Zoom gives us some ability to simulate some portion of in-person interaction, and for that we are profoundly grateful (for the most part).
We do love to grouse about what Zoom can’t do, i.e. what it misses out of the human experience of being together. In a Zoom meeting there are no touch, no smell, no sense of spacial arrangement, no two or more people speaking (or singing) simultaneously.
What we haven’t explored so well is what this medium offers that is different, and perhaps better in some way, than real life.
Pants optional. Notoriously, of course, for a Zoom meeting you only have to make presentable the upper half of your body. Around the time this blog began, news outlets were reporting that Walmart was selling more tops but fewer pants.
Surreptitious observation. Consider a Zoom meeting of 8 people, versus a physical gathering of the same people around a conference room table. With Zoom you can watch everyone’s facial reactions at once. The direction of your gaze is not a giveaway; in fact where you are looking is disconnected from whose image you may be looking at. (The arrangement of faces on each person’s screen is indeterminate.)
Egalitarianism. Zoom can impart an egalitarian feel to a meeting. There may be a meeting convener and “boss,” and that person may be endowed with extra powers (such as the ability to mute anyone or everyone); but visually, the boss appears the same as everyone else. In the gallery view, all are the same size. In the speaker view, there remains an egalitarian flavor: whoever speaks gets the focus of a large image, whether it’s the boss or the janitor.
Shy empowerment. Zoom can embolden shy people. Consider someone tasked with making a presentation to a group. Doing so in person might inspire anything from tremors to abject terror. Zoom imposes a psychological distance that can be a balm to the shy speaker.

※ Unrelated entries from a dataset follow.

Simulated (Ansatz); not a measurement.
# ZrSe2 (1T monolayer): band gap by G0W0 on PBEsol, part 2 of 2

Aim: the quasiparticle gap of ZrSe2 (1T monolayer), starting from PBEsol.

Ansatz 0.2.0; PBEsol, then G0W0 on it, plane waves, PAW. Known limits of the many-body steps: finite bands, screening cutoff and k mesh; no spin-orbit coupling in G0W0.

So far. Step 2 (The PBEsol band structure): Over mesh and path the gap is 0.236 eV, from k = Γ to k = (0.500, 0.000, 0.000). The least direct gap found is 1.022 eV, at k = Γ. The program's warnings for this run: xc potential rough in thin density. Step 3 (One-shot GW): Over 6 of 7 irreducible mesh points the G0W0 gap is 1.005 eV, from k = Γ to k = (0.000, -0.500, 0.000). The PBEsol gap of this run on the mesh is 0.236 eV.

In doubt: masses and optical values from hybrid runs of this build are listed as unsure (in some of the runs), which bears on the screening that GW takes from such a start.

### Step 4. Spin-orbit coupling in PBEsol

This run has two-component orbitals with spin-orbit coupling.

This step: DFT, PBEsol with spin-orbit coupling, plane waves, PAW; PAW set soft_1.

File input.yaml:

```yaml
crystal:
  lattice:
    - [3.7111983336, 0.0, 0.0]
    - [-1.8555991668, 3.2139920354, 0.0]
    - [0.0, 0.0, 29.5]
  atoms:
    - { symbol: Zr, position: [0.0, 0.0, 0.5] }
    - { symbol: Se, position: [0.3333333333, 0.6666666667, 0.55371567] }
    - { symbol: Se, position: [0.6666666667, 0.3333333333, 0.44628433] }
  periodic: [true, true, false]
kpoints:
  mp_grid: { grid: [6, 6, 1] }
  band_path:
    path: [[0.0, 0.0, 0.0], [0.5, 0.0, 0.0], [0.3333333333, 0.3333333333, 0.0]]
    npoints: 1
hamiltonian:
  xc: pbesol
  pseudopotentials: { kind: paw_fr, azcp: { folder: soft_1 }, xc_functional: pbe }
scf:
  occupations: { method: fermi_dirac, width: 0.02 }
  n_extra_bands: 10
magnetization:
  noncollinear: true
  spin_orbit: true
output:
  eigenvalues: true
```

Infovore empowerment. Zoom offers advantages to the infovore. During a meeting anyone can open an on-screen window and do some quick research. Depending on security settings, anyone may display their screen to all in order to share the fruits of such research. An in-person meeting allows no similar opportunity to share with all.
What else does Zoom do better (or just differently) than actual presence?
A friend on Facebook, who works in addicton recovery, left this comment when I posted a link to this post there:
“I’ve read, and heard, that Zoom has been a boon to those in early recovery who struggle to attend 12-Step meetings in person. The recovery community, at least in the DC area, has done a great job transitioning to virtual meetings, where folks who cope with shyness, anxiety and perhaps trauma histories can now safely check out these communities (without video if need be). This provides opportunity and increases the potential for finding the right support, the right fit, the right fellowship, and the level of initial comfort needed to engender further engagement. And that’s goodness.”